The AOGs and AAOGs had been through the Depression and WWII, had grown up with wood heat and were now delighted with oil. For most of them, their favorite vegetable was tobacco; their equivalent of of health clubs were bars and cocktail lounges, and they knew (as the wisdom of the day proclaimed) red meat was vital for survival.
Beyond that, their coin of the realm was socializing, and as a group they loved to talk. And that’s where Li’l Dopey Boy came in: I took in as many of their conversations as I could, usually as a listener, but sometimes as a participant (like most kids then, I knew where I fit in the adult world — seen, not heard). This was how I learned my chops as a decent shmoozer, a fair-to-middlin’ joke teller and a near-genius eavesdropper.
My tastes in subjects was catholic — I liked to hear anything they talked about — but my favorites were their Good Ole Days. Even then, though I didn’t realize it, I was a budding historian. And as one, I learned to classify my “sources” according to their reliability.
First were guys who were perfectly reliable. If they said something had happened, it had. Either they’d seen it, known another reliable person who had or had read it in a reputable source, which they could name. They might get some minor details wrong, but there was a lot of that going on then … as there is now.
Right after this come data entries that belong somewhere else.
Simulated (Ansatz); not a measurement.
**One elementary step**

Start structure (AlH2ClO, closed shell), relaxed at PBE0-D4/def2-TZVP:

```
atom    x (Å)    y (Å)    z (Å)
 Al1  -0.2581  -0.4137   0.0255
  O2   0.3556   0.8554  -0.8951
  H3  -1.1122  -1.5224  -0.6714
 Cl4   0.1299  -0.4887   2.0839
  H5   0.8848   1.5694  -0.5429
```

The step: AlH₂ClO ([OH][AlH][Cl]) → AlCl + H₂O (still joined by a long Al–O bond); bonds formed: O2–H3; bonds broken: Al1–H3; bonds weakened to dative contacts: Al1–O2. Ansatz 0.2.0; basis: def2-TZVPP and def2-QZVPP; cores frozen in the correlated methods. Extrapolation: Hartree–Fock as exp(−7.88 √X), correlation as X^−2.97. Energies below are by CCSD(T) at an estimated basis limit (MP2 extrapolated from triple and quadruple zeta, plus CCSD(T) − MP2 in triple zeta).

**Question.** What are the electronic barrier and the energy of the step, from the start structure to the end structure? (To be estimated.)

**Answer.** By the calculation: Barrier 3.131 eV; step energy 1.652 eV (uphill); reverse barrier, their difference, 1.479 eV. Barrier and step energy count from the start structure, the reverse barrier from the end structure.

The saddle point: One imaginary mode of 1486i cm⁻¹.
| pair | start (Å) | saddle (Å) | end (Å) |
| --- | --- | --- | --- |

The second bunch were the pathological liars. Essentially, everything they said was pure bunkum. They might, by the sheer volume of their bumpf, say something true. But then again, to use the old saw, even a blind chicken can find some corn. As a source, they were useless, but since everyone knew they were fulla crap, they provided that vital component of small town life called local color.
The third bunch were guys who didn’t intentionally lie, but who also didn’t vet their stuff. So their stories might’ve been true, or might’ve been embellished or might’ve even been the stuff of legends. But I listened to them all and tried to verify them as best I could. It was iffy work. Some tales I verified immediately; others I never verified and still others took decades to support. A fine example of the last one was the horse jumping off The Bluff (a 73-foot rock face on Bluff Island, on Lower Saranac Lake).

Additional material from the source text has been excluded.